Mazurek: Clippers continue to disappoint
Marek Mazurek | Wednesday, May 3, 2017
Leading up to the Warriors-Jazz Western Conference semifinal, Warriors backup Matt Barnes told the media that he would have rather played against the Los Angeles Clippers because the nightlife in Salt Lake City leaves much to be desired.
I’m sure the nightlife in Utah isn’t getting the credit it’s due, but that’s not the point.
The point is that Barnes and the Warriors probably should be playing in Los Angeles against the Clippers, but for what seems like the 50th year in a row, the Clippers disappointed in the playoffs.
Now, lots of teams fall short of expectations in the playoffs, but there’s a reason I’m singling out the Clippers.
First, of course, is the fact that they’ve lost before the conference finals for the sixth-straight season, making Chris Paul the NBA’s all-time leader in playoff minutes without reaching a conference final. But sometimes, what’s worse is not that a team lost, but how they lost. And man, do the Clippers have some stories to tell about that.

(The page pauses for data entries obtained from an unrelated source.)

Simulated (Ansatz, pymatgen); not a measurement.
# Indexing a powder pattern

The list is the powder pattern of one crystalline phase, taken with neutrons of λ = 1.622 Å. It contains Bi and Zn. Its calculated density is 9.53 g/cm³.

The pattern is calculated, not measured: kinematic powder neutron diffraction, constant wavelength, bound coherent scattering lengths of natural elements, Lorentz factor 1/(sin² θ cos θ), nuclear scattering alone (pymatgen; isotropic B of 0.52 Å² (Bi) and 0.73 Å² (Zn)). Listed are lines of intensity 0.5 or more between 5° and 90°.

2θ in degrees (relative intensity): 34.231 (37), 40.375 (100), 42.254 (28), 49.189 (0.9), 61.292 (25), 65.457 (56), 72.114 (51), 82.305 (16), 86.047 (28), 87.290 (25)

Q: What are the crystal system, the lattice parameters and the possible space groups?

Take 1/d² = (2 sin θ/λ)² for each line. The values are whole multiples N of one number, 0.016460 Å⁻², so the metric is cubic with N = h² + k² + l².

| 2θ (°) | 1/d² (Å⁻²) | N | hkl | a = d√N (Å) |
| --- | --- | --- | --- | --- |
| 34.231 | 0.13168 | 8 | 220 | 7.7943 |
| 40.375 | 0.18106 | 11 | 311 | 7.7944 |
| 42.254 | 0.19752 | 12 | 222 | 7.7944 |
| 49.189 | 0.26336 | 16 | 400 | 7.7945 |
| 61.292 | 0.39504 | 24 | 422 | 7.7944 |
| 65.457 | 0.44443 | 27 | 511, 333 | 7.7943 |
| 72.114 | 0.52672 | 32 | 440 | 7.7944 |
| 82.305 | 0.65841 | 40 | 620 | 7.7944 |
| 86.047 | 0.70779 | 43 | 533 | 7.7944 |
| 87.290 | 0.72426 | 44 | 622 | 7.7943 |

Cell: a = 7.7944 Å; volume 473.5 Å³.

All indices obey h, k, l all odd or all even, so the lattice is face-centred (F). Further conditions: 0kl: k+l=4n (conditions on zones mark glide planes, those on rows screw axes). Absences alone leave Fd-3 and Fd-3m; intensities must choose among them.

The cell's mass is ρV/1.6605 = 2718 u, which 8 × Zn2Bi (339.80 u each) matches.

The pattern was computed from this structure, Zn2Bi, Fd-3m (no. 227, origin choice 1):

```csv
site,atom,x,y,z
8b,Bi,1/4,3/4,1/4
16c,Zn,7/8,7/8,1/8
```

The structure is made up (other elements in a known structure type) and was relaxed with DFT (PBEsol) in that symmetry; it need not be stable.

The narrative goes all the way back to 2012 and it starts out promisingly. In 2012, the Clippers fought their way out of irrelevancy and made the playoffs, defeating the Memphis Grizzlies in an epic seven-game set. The Clippers were unceremoniously swept by the Spurs in the next round, but for the new nucleus of Chris Paul, Blake Griffin and DeAndre Jordan, it seemed a promising start to a new era.
But the hope of Clippers’ fans never panned out. Because over the next five years, Paul, Griffin and Jordan have lost before the conference finals, and in each series they lost, the Clippers held a lead.
In 2013, the Clippers went up 2-0 over Memphis, but the Grizzlies would have their revenge from the previous year and won the next four games to advance. In 2014, Paul and Co. took the first game from the Thunder in the conference semifinals, but weren’t able to best Kevin Durant and Russell Westbrook.
The worst of all the losses came in 2015 when the Clippers appeared ready to break through to the conference finals at last. They led Houston 3-1 and held a 15-point lead in the Game 5. Enter the choke. The Rockets came back to win that game and then the next three contests to advance and leave Los Angeles wishing Kobe Bryant still had some legs left.
In 2016, the Clippers again went up 2-0 over Portland, but lost four straight, and just this year, the Clippers were up over the Jazz 2-1, but lost in seven games, despite home-court advantage.
The Clippers weren’t ever the No. 1 or No. 2 seed in any of those years, so it’s not as if they were the overwhelming favorites. But the fact that they held leads of 2-0 and 3-1 in certain years says they had more than enough talent to pull out a series win. And yes Blake Griffin was injured for a couple of those runs, but I’ll refer you right back to the previous point: Leads in series means you have the talent necessary to pull it off, regardless of whatever else is going on.
Clearly something has to change in Los Angeles. Either the franchise needs a new coach or a new roster. Doc Rivers was a championship caliber coach with Boston, but losing multiple playoff series after holding leads points to a coaching failure. Making a change there would signal to the whole organization that faltering before the conference finals is no longer acceptable.
If you want to improve the roster, it’s clear either Griffin or Jordan needs to go. Griffin has proven he has trouble staying healthy, and both he and Jordan want to hang around the rim and get dunks. Griffin has made strides in improving his outside game, but at heart, he just wants to put his back to the basket and go to work. And of course, Jordan not being able to hit a free throw to save his life doesn’t help.
Adding another star to utilize Paul’s passing skills is what the Clippers need and potential free agent Paul George may be just what the team needs.
For now, the Clippers need to go back to the drawing board. But at least they don’t have to endure the horrid Utah nightlife any longer.
The views expressed in this column are those of the author and not necessarily those of The Observer.